Mobvoi TicWatch Pro Review: Dual Screen Smartwatch Can Live For Days

Mobvoi TicWatch Pro Review: Dual Screen Smartwatch Can Live For Days

Battery life is currently the biggest bottleneck holding our technology back. It doesn’t matter how powerful we can make our devices if they can’t stay alive, and nightly charging has become a norm for smart devices.

So if you tell me there’s a new smartwatch that can last 5-30 days, you absolutely have my attention.

The Mobvoi TicWatch Pro (RRP $369.99) is a new smartwatch that uses a dual layer display to prolong battery life – a low energy FSTN screen and a bright and colourful AMOLED. Running on Google Wear OS, it can be used across both iOS and Android with a download of the Wear OS app.

Under the hood is all the usual things we’ve come to expect from premium smartwatches. A heart rate monitor, GPS, NFC payment via Google Pay, and a variety of sensors so it can do things like wake when you lift your wrist.

It also has a water and dust resistance rating of IP68, though as much as I abuse my tech I still can’t stomach taking it for a swim.

It runs on a Qualcomm Snapdragon Wear 2100 chipset, which is a little disappointing for a premium product as it’s old tech (released in 2016), and it’s a chip we see very commonly in Wear OS devices. However, there’s also not many chipset options available, unless Mobvoi were to start producing their own.

The TicWatch Pro doesn’t feel particularly slow, but it’s not snappy either. I’d put it somewhat on par with or just below my series one Apple Watch – which is still a great device I’m happy to use today, but for a new product it’s usable but doesn’t wow me.
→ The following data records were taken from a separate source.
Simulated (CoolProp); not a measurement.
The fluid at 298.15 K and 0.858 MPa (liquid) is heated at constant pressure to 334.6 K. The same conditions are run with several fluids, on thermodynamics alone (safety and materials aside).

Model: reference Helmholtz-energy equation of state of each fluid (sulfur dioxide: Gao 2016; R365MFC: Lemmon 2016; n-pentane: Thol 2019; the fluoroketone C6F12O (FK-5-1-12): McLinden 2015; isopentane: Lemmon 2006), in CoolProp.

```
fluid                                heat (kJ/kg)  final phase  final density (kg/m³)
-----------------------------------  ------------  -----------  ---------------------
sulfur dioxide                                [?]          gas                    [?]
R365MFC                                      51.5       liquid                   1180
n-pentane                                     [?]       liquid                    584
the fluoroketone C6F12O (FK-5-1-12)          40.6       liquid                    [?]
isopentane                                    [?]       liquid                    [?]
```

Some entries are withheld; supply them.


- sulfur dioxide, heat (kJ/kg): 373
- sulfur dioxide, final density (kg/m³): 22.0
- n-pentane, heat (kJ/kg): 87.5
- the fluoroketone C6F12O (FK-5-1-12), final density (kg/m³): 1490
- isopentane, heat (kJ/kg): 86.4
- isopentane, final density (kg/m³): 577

There’s a fair bit of input lag, sometimes leading to furious tapping “just in case” your finger didn’t make proper contact with the screen. Apps can also take quite some time to load, and I have resorted to restarting the watch a few times.

It’s not enough to make the device feel useless, but it can be frustrating.

At first glance the dual display is really cool. The FSTN screen is persistently on, and gives you the time, date, and your steps taken. It looks like an old school digital watch, with it’s monochrome display and high visibility in sunlight.

It’s a nice way to turn a smartwatch into a regular watch that can still be smart sometimes. It’s not sexy, but it’s definitely functional.

This low-power FSTN display is also used in Essential Mode, which limits the available features in exchange for a much longer battery life – the elusive 30 days.

I reviewed this over a period shorter than that, so I can’t attest to that claim, but most people will be able to charge up well before then. If you can’t, or choose not to, you’re a freak and I don’t want to hear about it.

Essential Mode also doesn’t connect to your phone, meaning you won’t get notifications or have data uploaded to your phone. This kind of turns your smartwatch into a regular digital watch plus pedometer and heart rate monitor.

However, your phone can also count your steps, and many your heart rate, and has the added benefit of being a device you already own.

It’s still nice to have it keeping tabs on some fitness information, but it’s hardly worth using. The claim of 5-30 days battery life is highly dependent on the use of Essentials Mode, and in my real world testing it lasted about 3 days with mixed use.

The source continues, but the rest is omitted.